Whilst taking my GCSEs, I was one of two Muslims in my RS class. Our teacher often looked to us to give examples and offer our experiences when we were taught about religious practices like fasting and what women wear. It wasn’t her intention to single me out but, each time that I was asked to speak, I’d feel embarrassed. My friends and classmates didn’t see me as Muslim; I didn’t wear the hijab that they had been taught was what would identify me as one, or I seemed ‘too moderate’ in comparison to the westernised depiction of a Muslim that the media offered. I felt marked when she asked me to share my thoughts, as others turned in slight disbelief. On occasions where I said that I didn’t know more than had been explained by the teacher, I was met with “But aren’t you a Muslim?”, as though I should know every minute detail about my faith. The contradiction in conflicting approaches from the same people was confusing and unsettling. 

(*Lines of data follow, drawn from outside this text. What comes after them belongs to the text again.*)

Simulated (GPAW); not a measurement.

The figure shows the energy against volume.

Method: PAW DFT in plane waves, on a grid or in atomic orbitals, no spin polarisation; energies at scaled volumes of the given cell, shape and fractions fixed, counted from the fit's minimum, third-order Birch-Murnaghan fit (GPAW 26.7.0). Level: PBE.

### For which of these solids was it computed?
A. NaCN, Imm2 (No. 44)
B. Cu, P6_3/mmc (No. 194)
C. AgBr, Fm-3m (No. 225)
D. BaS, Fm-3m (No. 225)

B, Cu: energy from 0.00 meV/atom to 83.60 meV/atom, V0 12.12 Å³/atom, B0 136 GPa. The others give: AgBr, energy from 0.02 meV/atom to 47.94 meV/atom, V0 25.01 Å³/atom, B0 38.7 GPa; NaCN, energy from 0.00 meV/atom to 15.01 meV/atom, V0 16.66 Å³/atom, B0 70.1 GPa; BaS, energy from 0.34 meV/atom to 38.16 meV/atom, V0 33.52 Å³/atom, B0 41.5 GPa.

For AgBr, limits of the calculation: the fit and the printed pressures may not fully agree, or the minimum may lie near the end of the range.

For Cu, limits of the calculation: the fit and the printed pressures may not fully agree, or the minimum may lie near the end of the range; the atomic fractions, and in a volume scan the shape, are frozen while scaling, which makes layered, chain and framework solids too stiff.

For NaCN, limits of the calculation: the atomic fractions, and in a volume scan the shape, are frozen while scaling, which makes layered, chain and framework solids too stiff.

You’d think that perhaps, in these scenarios, I and my Muslim friend would have been able to confide in one another. Wrong. When she found out I was Muslim, but saw that I didn’t wear the hijab and that my Mum was from the UK, I was declared a “half-Muslim”. Similarly, in the same RS class that we shared – and the one in which I believed my peers saw me as “not Muslim enough” – my teacher soon turned to her as the authority on all things Islam. I was also told that I should be wearing the hijab. It felt as though she was silently declared as being more of a Muslim than me. I fell into my place, thinking of myself as inferior, and unaccepted by either side of the classroom.

When I began researching whether I should wear the hijab or not, it was out of feeling pressure from those around me, as though it would ‘prove’ my worth as a Muslim. That in itself was wrong – if I ever choose to wear it, then that is something that should come from myself. The irony is laughable; I lived in a society that was so sure of itself as being one of freedom and choice, yet felt as though I was being forced into wearing something by those around me. It also strikes me that the hijab is often still associated with oppression in the West, whereas to several of my friends and I, it is a symbol of liberation. It can free women of society’s objectification and expectations of what a woman should look like and challenge people to realise that a woman is so much more than her physical form. I might one day choose to wear the hijab, but that is not how I currently exercise my faith – something which is between Allah and I.

It’s painful to reflect on the many more stories of anti-Muslim rhetoric and racism that I have endured – how on my first day of college, when someone asked me where I came from and if I was a Muslim after seeing my name, the people around me actually shifted backwards in their seats; how an ex-boyfriend said I would be ‘disowned’ for being in a relationship and saw my family as some anti-female tyranny; how bigotry within my own family has caused rifts; how I have been exoticised in clubs and sexually harassed by men for being Middle Eastern; or how many times I have been labelled a ‘terrorist’, ‘bomber’, a ‘member of ISIS’ and ‘radical’, even by self-professed ‘woke’ millennials at university. It’s also sad to think that these stories are probably tame compared to others.

While last year’s BLM movement finally made me and several others realise how wrong these kinds of stories were, and how they shouldn’t be accepted, I have still chosen to write this anonymously. I am not ashamed of my background, in fact far from it. My friends would be the first to say how I don’t stop going on about wanting to shift bias in the Western media and how proud I am of the women I have descended from, who excelled academically and who would most certainly not be pushed around (trust me, never try and tell a woman in my family that they are oppressed). However, religion is, unfortunately, such a contested and disputed topic. It is often conflated with race, which is then exploited to feed peoples’ prejudice about religion. This is then open to misrepresentation, misuse and manipulation, as has been proven on too many occasions. 
What I can say, though, is that others’ bigotry is a reflection on them and not me. Religion and tolerance have been woven together in my life with more of an emphasis on what people do, rather than what they look like or what they say. And honestly, at this point, I shouldn’t and do not care if others think that I am not Muslim enough for them. If I see myself and behave as a Muslim, then that is enough.